Overview of the Ethernet Protocol and its types

Ethernet is one of the oldest LAN technology but still the most popular and the most widely used one in LAN environments. It is used in almost all networks including home, office, universities and enterprise networks. Of late, due to its higher rates over longer distances through optical media, it has gained popularity also as a WAN technology too.
Ethernet is basically a
  • next hop carrier data link layer protocol for carrying network layer packets between adjacent hops
  • a connectionless best effort data link layer protocol. That means it does not have the LLC layer functionality of logical links and applications should rely on the higher layers to provide reliability functionality.
  • For shared lines (e.g. bus), Ethernet supports the media access control (MAC) functionality through the use of the standard CSMA/CD protocol.
  • It supports error detection through CRC and flow control through PAUSE frames.
  • It does not support reliability and error correction
  • Its powerfulness comes due to its support for a wide variety of physical layer protocols, physical media, line rates and topologies (bus, star, point to point).
  • Its wide adaptability comes from its simple nature (connectionless, best-effort delivery approach) , backward compatibility between different variants (like FE, GigE etc.) and cheap cost of hardware implementation.
  • It supports half and full duplex mode of communication, though half duplex mode is outdated now.

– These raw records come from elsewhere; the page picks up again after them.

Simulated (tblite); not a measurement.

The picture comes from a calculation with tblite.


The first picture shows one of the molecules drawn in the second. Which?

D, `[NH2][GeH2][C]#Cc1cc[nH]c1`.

Basic Frame Structure of Ethernet

Ethernets framing structure follows the general data link layer frame structure, with fields for frame boundaries, addressing, protocol multiplexing, data and error detection (CRC). A typical Ethernet frame format is given in the diagram below:
A typical Ethernet Frame

A typical Ethernet Frame

As shown in the diagram, an Ethernet frame consists of the following fields:
  • A 7 byte repeated pattern of the value 10101010 named as Preamble, used to synchronize the receiver’s clock with that of the sender’s clock
  • A 1 byte Start-Of-Frame with value 10101011, to indicate to the receiver that the actual frame fields starts from the next byte after this special byte.
  • A 6 byte destination MAC address identifying the destination node of the frame at the data link layer
  • A 6 byte source MAC address identifying the sending node of the frame at the data link layer
  • An optional 4 byte VLAN header tag identifying the VLAN to which the frame belongs. This field is optional and is present only if VLANs are used in the network.
  • A 2 byte protocol type field containing the type of the layer 3 packet contained in the frame
  • A variable length DATA field that contains the actual L3 payload. The maximum length of this field is limited to 1500 bytes for normal ethernet frames, but can go upto higher values (around 9000 bytes) for special frames known as jumbo frames.
  • An optional padding field filled with value all zeros, used mainly to maintain a minimum Ethernet frame length. This is used only in cases where the DATA field is lesser than 46 bytes. An Ethernet frame has to be of minimum length equal to 64 bytes, including the 18 byte Ethernet header.
  • A 4 byte CRC field used for error detection purposes.
  • A normal Ethernet frame header is 18 bytes long, including the 4 byte CRC. 

Variants of Ethernet

There are different variants of Ethernet like 10Mbps Ethernet,100Mbps ( Fast Ethernet -FE),1000Mbps ( Gigabit Ethernet -GigE), 10 GigE, 100 GigE etc., mainly based on the data rate. WIthin each variant, there are multiple sub-types like 10Base2, 10BaseT, 1000BaseT etc., based on the type of the underlying physical media, the cable type, the maximum distance supported etc.
The following hold true for the different variants of Ethernet:

  • Framing structure remains the same across all variants, thereby enabling backward compatibility and allowing connectivity between Ethernet interfaces with different maximum speeds.
  • Main difference comes at the physical layer based on the following attributes
    • Maximum interface speed (10Mbps, 100 Mbps, 1000 Mbps, 1000Mbps, 10000Mbps etc.)
    • Line Encoding Techniques (e.g. Manchester encoding, 4B/5B encoding, 8B/10B encoding etc.)
    • Media types used (it can either be copper or optical)
    • Cable Types & Connectors (E.g. Cat2, Cat5, Cat 6 etc.)
    • Max Distance Separating nodes in the network (e.g. 10 metres, 20 meters, 100 meters etc.)
  • MAC is based on the CSMA/CD protocol


In all the variants of the Ethernet, CSMA/CD is the standard media access control collision resolution protocol used. CSMA/CD  is used mainly in bus topologies and in half duplex modes, where multiple nodes share the same bus and thereby contend for a channel. Basically CSMA/CD is based on:

 CSMA (Carrier Sense Multiple Access) – Each end node starts transmitting only if the line is not busy already, by looking for the presence of a carrier signal
 CD ( Collision Detection) – If the value of the signal voltage  transmitted on the line by a node is different from the line voltage appearing on the line, then the end node detects this as a collision. It immediately sends a special signal called as a JAM signal and stops further transmission of the current frame. Once a collision is detected, an end node uses an exponential backoff algorithm before it attempts retransmission.